Assisi


Assisi's photo The origin of Assisi, as for many other cities in Umbria is uncertain. It was a inhabited by the umbri, a local population settled in middle Italy. Successively it was under the influence of Etruscans and Romans, as it is well documented by the numerous vestiges of the roman municipium called Asisium.

The Ostrogoths of king Totila destroyed most of the town in 545. Assisi then came under the rule of the Lombards and later the Frankish Duchy of Spoleto.

The thriving city became an independent Ghibelline commune in the 11th century. Constantly struggling with the Guelph Perugia, it was during one of those battles, the battle at Ponte San Giovanni, that Francesco di Bernardone, (Francis of Assisi), was taken prisoner, setting in motion the events that eventually led him to live as a beggar and renounce the world.
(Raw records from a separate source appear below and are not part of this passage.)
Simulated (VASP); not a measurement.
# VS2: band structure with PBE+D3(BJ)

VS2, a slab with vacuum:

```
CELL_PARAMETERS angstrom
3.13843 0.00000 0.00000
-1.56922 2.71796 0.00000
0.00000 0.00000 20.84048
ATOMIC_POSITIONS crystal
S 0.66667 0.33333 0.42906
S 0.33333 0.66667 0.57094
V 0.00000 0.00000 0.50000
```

The Rocca Maggiore, the imperial fortress on top of the Mount Subasio, was plundered by the people in 1189, but rebuilt in 1367 on orders of the papal delegate, cardinal Gil de Albornoz.

In the beginning Assisi fell under the rule of Perugia and later under several despots, such as the soldier of fortune Biordo Michellotti, Gian Galeazzo Visconti, duke of Milan, Francesco I Sforza, another duke of Milan, Jacopo Piccinino and Federico I of Montefeltro, lord of Urbino. The city went into a deep decline through the plague of the Black death in 1348 AD.

In 1569 construction was started of the Basilica of Santa Maria degli Angeli. During the renaissance and later centuries, the city continued to develop peacefully, attested by the 17th-century palaces of the Bernabei and Giacobetti. Now the site of many a pilgrimage, Assisi is linked in legend with its native son, St. Francis. The gentle saint founded the Franciscan order and shares honors with St. Catherine of Siena as the patron saint of Italy. He is remembered by many, even non-Christians, as a lover of nature (his preaching to an audience of birds is one of the legends of his life).